Options 3, Section 15 and Options 3, Section 16
The Exchange proposes to add provisions within Options 3, Section 15 at paragraph (b)(2), related to Simple Order Risk Protections, and Options 3, Section 16 at paragraph (e), related to Complex Order Risk Protections, to describe a current limitation that exists within its rules today as to the number of contracts an incoming order or quote may specify. Specifically, for simple orders, the maximum number of contracts, which shall not be less than 10,000 contracts, is established by the Exchange from time-to-time. For Complex Orders, the maximum number of contracts (or shares), which shall not be less than 10,000 contracts (or 100,000 shares), is established by the Exchange from time-to-time. Orders or quotes that exceed the maximum number of contracts/shares are rejected. This System limitation is the same on all Nasdaq affiliated exchanges.[5] Today, Nasdaq ISE, LLC (“ISE”), Nasdaq GEMX, LLC (“GEMX”) and Nasdaq MRX, LLC (“MRX”) describe this limitation within their rules at Options 3, Section 15(a)(2)(B). ISE and MRX also describe the Size Limitation within Options 3, Section 16(c)(2). Phlx proposes to similarly describe this limitation in its rules.
Options 3, Section 7
The Exchange also proposes to amend Options 3, Section 7(c)(2), Types of Orders and Order and Quote Protocols, which describes Immediate-or-Cancel Orders or “IOC” Orders. Today, the Exchange describes an IOC order as a Market Order or Limit Order to be executed in whole or in part upon receipt. Any portion not so executed is cancelled.[6] Options 3, Section 7(c)(2)(B) provides that IOC orders may be entered Start Printed Page 30997through FIX [7] or SQF,[8] provided that an IOC order entered by a Market Maker [9] through SQF is not subject to the Order Price Protection or the Market Order Spread Protection in Options 3, Section 15(a)(1) and (a)(2), respectively. With the proposed addition of the Size Limitation to proposed new Options 3, Section 15(b)(2) and Options 3, Section 16(e), the Exchange also proposes to note that Size Limitation does not apply to IOC orders entered through SQF.

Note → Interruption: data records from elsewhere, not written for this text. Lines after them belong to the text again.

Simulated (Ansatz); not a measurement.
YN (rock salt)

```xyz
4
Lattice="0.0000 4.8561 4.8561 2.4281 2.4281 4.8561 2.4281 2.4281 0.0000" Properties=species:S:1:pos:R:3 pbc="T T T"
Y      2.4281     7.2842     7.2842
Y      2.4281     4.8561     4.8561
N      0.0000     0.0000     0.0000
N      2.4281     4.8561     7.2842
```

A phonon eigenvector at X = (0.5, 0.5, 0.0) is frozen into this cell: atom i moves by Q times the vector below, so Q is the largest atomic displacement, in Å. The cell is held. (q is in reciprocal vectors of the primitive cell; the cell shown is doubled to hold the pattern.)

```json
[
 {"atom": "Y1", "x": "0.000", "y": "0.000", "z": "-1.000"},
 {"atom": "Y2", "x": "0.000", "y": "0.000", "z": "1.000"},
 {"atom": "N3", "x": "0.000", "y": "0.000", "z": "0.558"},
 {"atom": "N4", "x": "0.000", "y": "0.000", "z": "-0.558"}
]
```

Today, orders that are entered as IOC by a Market Maker through SQF are subject to the protections in Options 3, Section 15, except for Order Price Protection and Market Order Spread Protection. The Exchange proposes to add Size Limitation to the list of protections that are available for IOC orders entered through FIX, but not SQF. In addition, the Exchange proposes to note within Options 3, Section 7(c)(2), that, “IOC orders may be entered through FIX or SQF, provided that an IOC order entered by a Market Maker through SQF is not subject to the Order Price Protection, the Market Order Spread Protection, or the Size Limitation in Options 3, Section 15(a)(1), (a)(2) and (b)(2), respectively, or Size Limitation within Options 3, Section 16(e).” The addition of this rule text will bring greater clarity to the order type.
The Exchange notes that while only orders are entered into FIX, SQF is a quote protocol that also permits Market Makers to enter IOC orders that do not rest on the order book. The Exchange has not elected to utilize Size Limitation on SQF as it did for FIX because Market Makers only utilize SQF to enter IOC orders and Market Makers are professional traders with their own risk settings. FIX, on the other hand, is utilized by all market participants who may not have their own risk settings, unlike Market Makers.
Market Makers utilize IOC orders to trade out of accumulated positions and manage their risk when providing liquidity on the Exchange. Proper risk management, including using these IOC orders to offload risk, is vital for Market Makers, and allows them to maintain tight markets and meet their quoting and other obligations to the market. Market Makers handle a large amount of risk when quoting and in addition to the risk protections required by the Exchange. Market Makers utilize their own risk management parameters when entering orders, minimizing the likelihood of a Market Maker's erroneous order from being entered. The Exchange believes that Market Makers, unlike other market participants, have the ability to manage their risk when submitting IOC orders through SQF and should be permitted to elect this method of order entry to obtain efficiency and speed of order entry, particularly in light of the continuous quoting obligations the Exchange imposes on these participants.
The Exchange believes that allowing Market Makers to submit IOC orders through their preferred protocol increases their efficiency in submitting such orders and thereby allows them to maintain quality markets to the benefit of all market participants that trade on the Exchange. Further, unlike other market participants, Market Makers provide liquidity to the market place and have obligations.[10] Thus, the Exchange opted to not offer Size Limitation for IOC orders entered through SQF because Market Makers have more sophisticated infrastructures than other market participants and are able to manage their risk.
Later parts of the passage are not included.